V.

As in most countries, the Liberal party falls into two divisions: the moderate or “national” Liberals, and the progressive or “ultra” Liberals. Their forces are of about equal strength in the Reichstag. The former section stands for the manufacturing interests, the latter for the commercial, and both for the monarchist middle class, which is opposed to any interference by a religious authority, whatever creed it may represent.

The National Liberals can point to a glorious past, for during the first years of the Empire they formed the solid kernel of the majority which faithfully voted for all the bills brought in by Bismarck. Notwithstanding some passing fits of ill-humour and sulkiness, they have continued to register their votes for laws of national interest and for world-policy, for the increase of armaments and for colonial expenditure. One might have imagined that a certain affinity of thought, a similar leaning towards a secular régime which would entirely prevent the clergy from directing moral education, a like distaste for aristocratic influences, would have made them look with a less unfriendly eye upon a foreign Liberal Government such as that of the French Republic. One might have been tempted to believe that they would make some effort, now and then, to bridge the gulf of hatred that kept the two countries apart. As a matter of fact, they have bent their energies towards widening that gulf. The German suspicions as to the revengeful designs of the French Republic were never more strongly encouraged than by the speeches of the National Liberal leader, Herr Bassermann, on foreign affairs, a subject on which he was one of the most popular speakers in the Reichstag. These utterances were a series of indictments, no less unjust than spiteful, against a nation which he had never taken the trouble to study, or which he had only seen through the spectacles of an aggravated Germanism. Thus the war must have satisfied the heartfelt desires of Herr Bassermann and his followers.
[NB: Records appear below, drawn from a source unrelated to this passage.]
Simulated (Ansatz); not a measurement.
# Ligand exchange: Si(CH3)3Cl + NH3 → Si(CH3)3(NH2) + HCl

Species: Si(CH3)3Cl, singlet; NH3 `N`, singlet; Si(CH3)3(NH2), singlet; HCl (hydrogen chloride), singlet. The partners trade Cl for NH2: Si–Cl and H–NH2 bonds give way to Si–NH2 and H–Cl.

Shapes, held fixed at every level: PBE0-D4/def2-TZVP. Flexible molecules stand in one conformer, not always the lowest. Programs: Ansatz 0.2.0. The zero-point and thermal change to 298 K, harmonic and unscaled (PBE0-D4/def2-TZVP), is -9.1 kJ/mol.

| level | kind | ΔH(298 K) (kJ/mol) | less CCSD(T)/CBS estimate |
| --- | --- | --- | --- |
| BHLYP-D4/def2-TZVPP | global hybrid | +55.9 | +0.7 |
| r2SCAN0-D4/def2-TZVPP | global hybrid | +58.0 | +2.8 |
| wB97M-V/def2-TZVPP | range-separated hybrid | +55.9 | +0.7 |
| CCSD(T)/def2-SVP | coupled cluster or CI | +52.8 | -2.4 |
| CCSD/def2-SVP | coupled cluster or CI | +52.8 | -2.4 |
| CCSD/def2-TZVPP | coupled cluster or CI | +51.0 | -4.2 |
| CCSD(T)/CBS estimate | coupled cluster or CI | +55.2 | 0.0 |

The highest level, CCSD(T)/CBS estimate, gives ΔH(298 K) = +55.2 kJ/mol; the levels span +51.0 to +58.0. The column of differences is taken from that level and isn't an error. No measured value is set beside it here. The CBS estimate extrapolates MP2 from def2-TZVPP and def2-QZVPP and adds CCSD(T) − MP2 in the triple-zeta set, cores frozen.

For a long time the Progressive Democrats, who opposed the spread of militarism, voted against any increase of military burdens. It was the triumph of Prince von Bülow’s tactical skill that he induced these extremist representatives of the middle classes to change front and to swell the ranks of the Conservatives and National Liberals, so as to form a Governmental and militarist majority. Henceforth the Progressives were always meek supporters of any increase in the Imperial forces. That they adopted this course at first in the interests of national defence is fairly obvious; but they cannot have been blind to the aggressive character of the 1913 army bill. They accepted in advance all the consequences of this measure, because they too had rallied to the cause of world-policy and colonial expansion. These ideas were floating in the atmosphere of the Reichstag, as well as in the air that all who were concerned with statecraft breathed in Berlin.